Wrong, pure and simple. It's already been discussed in great detail, and to blatant rejection of your indefensible arguments, over the past several years. It was expressly rejected by the court when raised by Psystar. Obvious troll is obvious, as the kids say. It can be repeated ad nauseum, even in the face of defeat after defeat, but you will never learn and have never attempted to educate yourself. It's over; your argument is utterly without merit. If you want to be at least in the ball park, talk iTunes; at least Apple has market power there.

For the benefit of readers who are not familiar with this old tirade, naturally related components sold together is not unlawful tying. Having to buy from Apple to get Apple features is not tying any more than having to buy a Magellan GPS to get their software is or having to buy a Mazda to get a rotary engine. Even further, tying is not illegal. Tying with market impact isn't even itself illegal. Selling software for your own hardware is naturally related and thus excluded from the Sherman and Clayton Act provisions.

If Microsoft had gotten into the hardware business and sold its OS only for its own customers, they'd have been in the clear, too. HP does it. Palm and Nokia do it. NeXT did it until shortly before they collapsed. SGI and IBM did it in their time. Microsoft severed the natural relationship by creating a product intended for general consumption; even still, had they chosen to partner with Dell and Acer but not HP or Toshiba or IBM/Lenovo, that too would have been fine (and prevented the formation of the monopoly that they later abused and put them in the hot seat in the first place).

I think your own post has the solution for your unoriginal rants:
"If you cannot follow or don't understand the topic or what's involved in it, then perhaps it would be better to stay out of the conversation."

No, their hardware sales by volume are highly consistent with their overall OS share, at about 7-8%. If each manufacturer shipped an in-house OS, Mac OS would be in fifth place for both categories. In other words, their hardware sales are exactly in line with their overall market share, far from the disproportionate situation you claim.

Microsoft's revenue from Windows is also highly consistent with its market share. They reported about 13B of 58B total from their Windows division in 2009 (about 20%). If you priced the OS X value at $129 per Mac sold, that would work out to about $1.6B or 12% of Microsoft's Windows revenue, which is indeed slightly higher than the 9% you'd expect by market share, except that you can't compare the two because of massive pricing differentials in the products (namely Microsoft's deep OEM discounts [to $50] and steep retail pricing [to $300+]). Still, not the immense disproportionality you claim exists.

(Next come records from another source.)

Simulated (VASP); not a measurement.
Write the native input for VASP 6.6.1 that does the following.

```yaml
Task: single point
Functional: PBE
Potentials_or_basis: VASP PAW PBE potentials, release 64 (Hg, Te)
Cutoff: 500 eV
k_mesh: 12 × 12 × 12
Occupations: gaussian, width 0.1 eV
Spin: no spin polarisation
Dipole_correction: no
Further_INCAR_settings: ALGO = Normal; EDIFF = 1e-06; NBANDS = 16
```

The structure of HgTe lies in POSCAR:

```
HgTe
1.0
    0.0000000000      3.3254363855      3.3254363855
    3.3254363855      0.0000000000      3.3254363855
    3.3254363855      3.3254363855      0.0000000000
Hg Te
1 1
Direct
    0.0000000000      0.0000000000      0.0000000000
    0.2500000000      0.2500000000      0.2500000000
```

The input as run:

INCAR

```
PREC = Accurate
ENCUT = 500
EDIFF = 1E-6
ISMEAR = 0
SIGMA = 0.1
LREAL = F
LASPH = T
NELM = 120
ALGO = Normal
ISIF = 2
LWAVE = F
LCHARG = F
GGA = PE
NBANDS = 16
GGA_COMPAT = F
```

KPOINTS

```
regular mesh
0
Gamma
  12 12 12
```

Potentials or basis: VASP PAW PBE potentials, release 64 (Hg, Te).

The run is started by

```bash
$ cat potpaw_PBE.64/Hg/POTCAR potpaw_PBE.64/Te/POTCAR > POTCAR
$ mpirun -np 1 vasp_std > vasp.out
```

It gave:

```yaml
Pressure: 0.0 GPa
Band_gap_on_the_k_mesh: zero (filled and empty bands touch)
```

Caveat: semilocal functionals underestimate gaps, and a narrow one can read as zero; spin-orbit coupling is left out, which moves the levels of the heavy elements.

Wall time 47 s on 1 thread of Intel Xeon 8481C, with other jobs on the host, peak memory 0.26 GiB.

The size of the two companies has nothing to do with OS market share. Most (80%) of Microsoft's revenue comes from sources other than Windows. Simultaneously, even if Apple sold all of its computers without an OS and billed full price for every single OS X copy, it would still account for less than 4% of Apple's revenues.

Your entire market share rant is completely irrelevant, in other words.

Indeed it does.
Hey, thanks for this. I'm sure it's been gone over in detail before, but this is the first I've seen the analysis laid out so clearly.

Also, thank you for arguing without putting anything but OS and OEM in all caps.
 
It's funny how the justice department is now investigating Apple based on their <30% share of the music market given there ARE viable alternatives to the EXACT same music

No, smart guy...the investigation is based on Apple's ~70% share of the online music market. Try getting your facts straight before shooting off next time.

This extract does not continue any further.